I found, introduction of local memory buffer in matrix multiplication kernel
speeds up computation but it calls for more synchronization among work-items in a work-group,
using barrier(s). Synchronization burdens work items, lowering speedup which could be obtained
in absence of them.

So I discovered subgroups, which can be considered subset of work-items
in a work-group. Subgroups provide me with powerful in-built functions, which can be applied
on whole work group itself, rather than each work item applying on self & then synchronizing using other
means like barrier. Notice, I'm using 1D local buffer of width B, where B work items accessing
B memory locations from local buffer --- resulting into total B*B memory accesses for each tile.
Let's take a look at this code snippet from last kernel.

...
// `acc_local[0]` is accessed by each of B work items, resulting into
// B-many memory accesses of same address from different work items
for (uint k_ = 0; k_ < B; k_++) {
sum += acc_local[k_] * acc_matrix_b[k + k_][c];
}
it.barrier();
...

As I mentioned subgroup collective functions can be applied on whole subgroup, instead of each individual work items, this can be leveraged for reducing B*B memory accesses for each tile to only B many of those. Single work item reads memory address acc_local[i], remaining (B-1)-many work items hear broadcast. Broadcast collective function gives me way to avoid barriers --- substantiallly decreasing explicit synchronization cost. This approach indeed enhances computational speed up obtained.
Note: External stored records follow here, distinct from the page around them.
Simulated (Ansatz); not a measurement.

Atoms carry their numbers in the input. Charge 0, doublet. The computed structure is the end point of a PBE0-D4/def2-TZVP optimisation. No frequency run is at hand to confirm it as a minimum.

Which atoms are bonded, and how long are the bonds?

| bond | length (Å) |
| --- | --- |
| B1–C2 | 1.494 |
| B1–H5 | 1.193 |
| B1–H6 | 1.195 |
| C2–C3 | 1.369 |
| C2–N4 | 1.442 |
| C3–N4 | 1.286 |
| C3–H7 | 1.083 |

// another better approach with subgroup
// collective function
h.parallel_for(nd_range<2>{{N, N}, {1, B}}, [=](nd_item<2> it) {
// figure out which sub group this work item is part of
sycl::ONEAPI::sub_group sg = it.get_sub_group();
// figure out which cell being computed
const size_t r = it.get_global_id(0);
const size_t c = it.get_global_id(1);
// l ∈ [0, B)
const size_t l = it.get_local_id(1);
float sum = 0.f;
for (uint k = 0; k < N; k += B) {
float tile = acc_matrix_a[r][k + l];
// broadcast common cell of interest ( of matrix A )
// to all work items
//
// provides with inbuilt sychronization ! 🔥
for (uint k_ = 0; k_ < B; k_++) {
sum += sycl::ONEAPI::broadcast(sg, tile, k_) * acc_matrix_b[k + k_][c];
}
}
acc_matrix_c[r][c] = sum;
});

I run 3 parallel matrix multiplication implementations with 1024x1024 operand matrices, in order, on both CPU & GPGPU and obtain following result. It's clearly understandable that subgroup collective function based implementation produces impressive result on GPGPU, due to in-built hardware support for low-cost synchronized computation/ communication. When running on CPU, I use workgroup size of B = 4, on the other hand when running on GPU, I use workgroup size of B = 32. These are preferred subgroup sizes of respective implementations.

$ dpcpp -fsycl mat_mul.cpp && ./a.out # on CPU node
running on Intel Xeon Processor (Skylake, IBRS)
matmul_v0, in 519 ms
matmul_v1, in 330 ms
matmul_v2, in 119 ms 🌟
$ dpcpp -fsycl mat_mul.cpp && ./a.out # on GPU node
running on Intel(R) Iris(R) Xe MAX Graphics [0x4905]
matmul_v0, in 225 ms
matmul_v1, in 21 ms
matmul_v2, in 18 ms 🔥

I keep all these implementations here for future reference.
In coming days, I plan to explore heterogeneous parallel programming with SYCL DPC++ more, while implementing other algorithms & sharing my understanding.

Have a great time !